Basic Optimization Techniques¶
Learn the fundamental optimization techniques that will give you the biggest performance improvements with minimal effort. These strategies are easy to implement and will significantly speed up your plotting workflows.
Overview¶
Basic optimization focuses on quick wins that provide immediate performance benefits without requiring complex changes to your code. These techniques are suitable for most users and will solve common performance bottlenecks.
Key Benefits¶
- Faster plot generation - Reduce wait times from minutes to seconds
- Lower memory usage - Handle larger datasets without crashing
- Better interactivity - Smoother interactive plotting
- Improved resource usage - More efficient CPU and RAM utilization
Quick Wins¶
1. Downsample Data for Interactive Use¶
Problem: Large datasets make interactive plotting slow and unresponsive.
Solution: Downsample data for interactive viewing, use full resolution only for final exports.
import numpy as np
from monet_plots import SpatialPlot
# Before: Slow interactive plotting
large_data = np.random.random((500, 500)) # 250K points
plot = SpatialPlot()
plot.plot(large_data) # Takes several seconds
# After: Fast interactive plotting
downsampled_data = large_data[::5, ::5] # 10K points
plot = SpatialPlot()
plot.plot(downsampled_data) # Takes fractions of a second
Downsampling Strategies:
import numpy as np
def smart_downsample(data, target_points=10000):
"""Intelligently downsample data to target point count."""
total_points = np.prod(data.shape)
if total_points <= target_points:
return data # No downsampling needed
# Calculate downsampling factors
downsample_factor = int(np.sqrt(total_points / target_points))
# Apply downsampling
downsampled = data[::downsample_factor, ::downsample_factor]
return downsampled
# Usage
data = np.random.random((1000, 1000))
efficient_data = smart_downsample(data, target_points=25000) # 40x40 grid
2. Close Plots Properly¶
Problem: Unclosed plots accumulate in memory, causing slowdowns and crashes.
Solution: Always close plots when you're done with them.

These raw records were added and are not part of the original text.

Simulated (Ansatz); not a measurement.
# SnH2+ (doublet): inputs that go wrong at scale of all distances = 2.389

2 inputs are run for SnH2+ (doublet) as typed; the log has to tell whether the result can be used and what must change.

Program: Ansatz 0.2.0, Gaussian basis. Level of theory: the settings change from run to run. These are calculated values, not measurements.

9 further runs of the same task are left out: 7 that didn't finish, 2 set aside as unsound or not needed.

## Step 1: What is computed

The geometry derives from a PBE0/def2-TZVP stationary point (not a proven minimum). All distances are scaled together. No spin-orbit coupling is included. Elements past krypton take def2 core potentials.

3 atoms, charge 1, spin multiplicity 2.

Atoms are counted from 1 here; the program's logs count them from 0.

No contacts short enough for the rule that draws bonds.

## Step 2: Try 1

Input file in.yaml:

import matplotlib.pyplot as plt
from monet_plots import TimeSeriesPlot
# Problem: Memory leak
for i in range(10):
plot = TimeSeriesPlot()
plot.plot(df, x='time', y='value')
plot.save(f"plot_{i}.png")
# plot.close() # Missing this line causes memory buildup!
# Solution: Proper cleanup
for i in range(10):
plot = TimeSeriesPlot()
plot.plot(df, x='time', y='value')
plot.save(f"plot_{i}.png")
plot.close() # Important: Free memory
# Or use context manager for automatic cleanup
for i in range(10):
with TimeSeriesPlot() as plot:
plot.plot(df, x='time', y='value')
plot.save(f"plot_{i}.png")
3. Use Efficient Data Types¶
Problem: Using inefficient data types slows down operations.
Solution: Choose appropriate data types for your data.
import numpy as np
import pandas as pd
# Before: Inefficient data types
data_float64 = np.random.random((1000, 1000)).astype(np.float64) # 8 bytes per element
memory_usage = data_float64.nbytes / (1024**2) # ~7.6 MB
# After: Optimized data types
data_float32 = np.random.random((1000, 1000)).astype(np.float32) # 4 bytes per element
optimized_memory = data_float32.nbytes / (1024**2) # ~3.8 MB (50% reduction!)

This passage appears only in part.